In that particular unit is a combination of both transistors and tubes. Both require completely different kinds of power supply feeds. Does the tube light up? If it lights up, it is getting the heater voltage supply. No lights would indicate a problem with the bipolar power supply fee to the dysfunctional channel. Since the LEDs are generally fed from the positive supply rail, a resistor feeding the dysfunctional channel from the power supply for that particular channel would be my first thought. Carbon film resistors can sometimes crack without looking burned. You'll need the schematic to trace the power supply output which will split off to 2 independent resistors one going to each channel. The negative side of the power supply may still be fine but without the positive side, you will not get any LEDs and you will certainly not get any audio. There is likely no individual voltage regulators powering each side. Without a schematic I can't possibly know that for certain. Some folks do send out a higher unregulated voltage from the power supply and do put individual voltage regulators to supply each channel but generally that is not the case. Especially on more budget oriented equipment.
If and when you locate that positive supply resistor, you shouldn't have to pull it out from the circuit board in order to test it. You certainly do not want to test it with the power on as this would damage the ohm meter. And you do want to let the voltage dissipate after disconnecting the power. Make sure you disconnect the power and not just turn the unit off.
Another issue could be that an IC chip has failed and shorted? Though this would generally then sink more current through the power supply resistor causing it to overheat and turn brown and is not black. A shorted IC even if the resistor was of a high enough value to not overheat and burn out, would still sink enough current to prevent the LED indicators from lighting at all. So if any IC chips are on sockets, you may want to carefully utilize an IC chip puller or carefully put a miniature screwdriver underneath the chip to help dislodge it from the socket. If you pull it out by hand, you risk bending or breaking the leads. Make sure you observe the polarity of the chip within the socket (provided it has a socket?) And without any extra spare IC chips, you could carefully swap them from the working channel to see if that corrects the problem.
With transistors, in order to test them, you would actually need to remove the leads from the circuit board when utilizing your ohm meter. Testing transistors with an ohm meter is fairly straightforward. You should see a high resistance and by reversing your test leads you should see a lower resistance. But unless the transistor is actually shorted, you should still have LEDs that work.

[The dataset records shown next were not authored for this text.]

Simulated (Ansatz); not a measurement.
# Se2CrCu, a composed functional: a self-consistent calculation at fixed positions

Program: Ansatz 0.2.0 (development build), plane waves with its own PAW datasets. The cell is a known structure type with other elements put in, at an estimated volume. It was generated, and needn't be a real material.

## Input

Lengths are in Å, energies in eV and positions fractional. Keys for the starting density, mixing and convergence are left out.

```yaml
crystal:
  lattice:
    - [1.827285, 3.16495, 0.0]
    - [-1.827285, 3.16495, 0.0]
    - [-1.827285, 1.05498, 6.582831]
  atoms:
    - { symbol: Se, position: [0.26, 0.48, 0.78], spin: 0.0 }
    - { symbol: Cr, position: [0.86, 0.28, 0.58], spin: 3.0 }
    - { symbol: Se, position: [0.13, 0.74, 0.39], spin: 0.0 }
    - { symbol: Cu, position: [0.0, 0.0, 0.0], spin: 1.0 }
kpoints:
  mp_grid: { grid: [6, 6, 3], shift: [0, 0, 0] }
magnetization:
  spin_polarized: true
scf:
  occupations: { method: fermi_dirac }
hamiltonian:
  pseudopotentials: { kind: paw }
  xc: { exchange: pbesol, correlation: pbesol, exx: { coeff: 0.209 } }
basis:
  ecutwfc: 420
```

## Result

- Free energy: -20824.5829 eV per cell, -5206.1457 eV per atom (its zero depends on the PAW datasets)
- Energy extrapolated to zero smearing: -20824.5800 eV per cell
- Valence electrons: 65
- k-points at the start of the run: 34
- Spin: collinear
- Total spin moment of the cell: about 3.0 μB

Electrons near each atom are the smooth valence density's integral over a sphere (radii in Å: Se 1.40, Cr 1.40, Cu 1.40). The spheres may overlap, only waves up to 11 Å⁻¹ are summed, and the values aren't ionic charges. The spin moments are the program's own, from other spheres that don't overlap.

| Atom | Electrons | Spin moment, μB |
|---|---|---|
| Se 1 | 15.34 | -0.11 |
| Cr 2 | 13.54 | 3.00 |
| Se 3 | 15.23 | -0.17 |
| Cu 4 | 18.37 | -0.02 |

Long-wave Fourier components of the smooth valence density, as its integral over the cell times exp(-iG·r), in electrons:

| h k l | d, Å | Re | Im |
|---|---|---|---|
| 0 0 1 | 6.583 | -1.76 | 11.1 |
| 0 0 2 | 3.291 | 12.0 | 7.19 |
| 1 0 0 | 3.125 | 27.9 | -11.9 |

Now when removing a transistor from a circuit board, only a low wattage soldering pencil should be used. The lower the wattage, the better which translates to lesser heat. You can cook a transistor to death relatively quickly. Utilizing a solder wick (it's a braided piece of wire designed to suck up the solder and available at most electronics stores) or, you can utilize a solder sucker. I like the big blue ones with the yellow tip plunger known as a " SOLDAPULLIT " Which generally run around 15-$20. Though they are not completely necessary the solder will fill in the hole where the transistor is mounted if you don't use one. Then it becomes a little more of a challenge to get that transistor lead back into the hole of the PCB board. And this is known as component level troubleshooting an art by itself. Remember to heat the PC board solder pad and not the transistor directly. And try to do this as quickly as possible in order not to overheat the transistor. This can take some time to perfect but when done correctly, the benefits can be very gratifying.
Replacing an IC chip that is soldered directly to the circuit board without a socket maintains the same issue of heat damage. And they are a heck of a lot harder to un-solder. This is where that's solder wick or a solder sucker becomes a virtual necessity. Once most of the solder has been cleared from the solder pads on the PCB board, you'll still need a slender small screwdriver to pry it loose from the PC board. Do not force it. Let the IC chip cool and try to determine which lead ain't lettin' go. Then without the IC chip installed, power up the device again and see if you get LED indicators.
These are my best suggestions without having to go run all over town. Though a local trip to your nearest Radio Shaft may be necessary? They have everything you need to effect this repair. Except, of course, precisely identical replacement parts. But even many general-purpose parts can be substituted to get the unit functional again, albeit, it may have a different sound, may have more noise, may have less gain? They should also have some kinds of substitution books to indicate if they in fact have any compatible replacement parts. Some IC chips that are of the 8 pin dip style can have either one operational amplifier within them or two. This is a big factor. Just because it might look the same does not make it the same. Nor will it have the same pinouts, power supply connections, input and output connections. Unfortunately, I'm too lazy to go online and start searching for the schematic for your device. Your manual (hopefully) should have been included with your device. I will tell you one thing, Avid/Digi design does not include any schematics with any of their hardware and does not even make them available online or by mail. They gave me a bunch of BS about proprietary blah blah, which is just a load of BS and completely unprofessional as far as I'm concerned. That's why I hate their crap. You're left to strictly trace everything out yourself. And that requires a certain amount of understanding. I have that understanding. I've done that in the past. But virtually every piece of professional audio equipment through time has always included schematics for the technicians who need to fix them. So when no schematics are included or online, I don't consider the product professional in any stretch of the imagination. There ain't nothing proprietary in Avid's crap. Many people who have taken the time to trace out their circuitry modify them. And there's good reasons to do so with their crap. dbx usually provides schematics. Even though they have utilized certain devices that are proprietary, they at least give you the schematic and show the proprietary device but not its internal circuitry.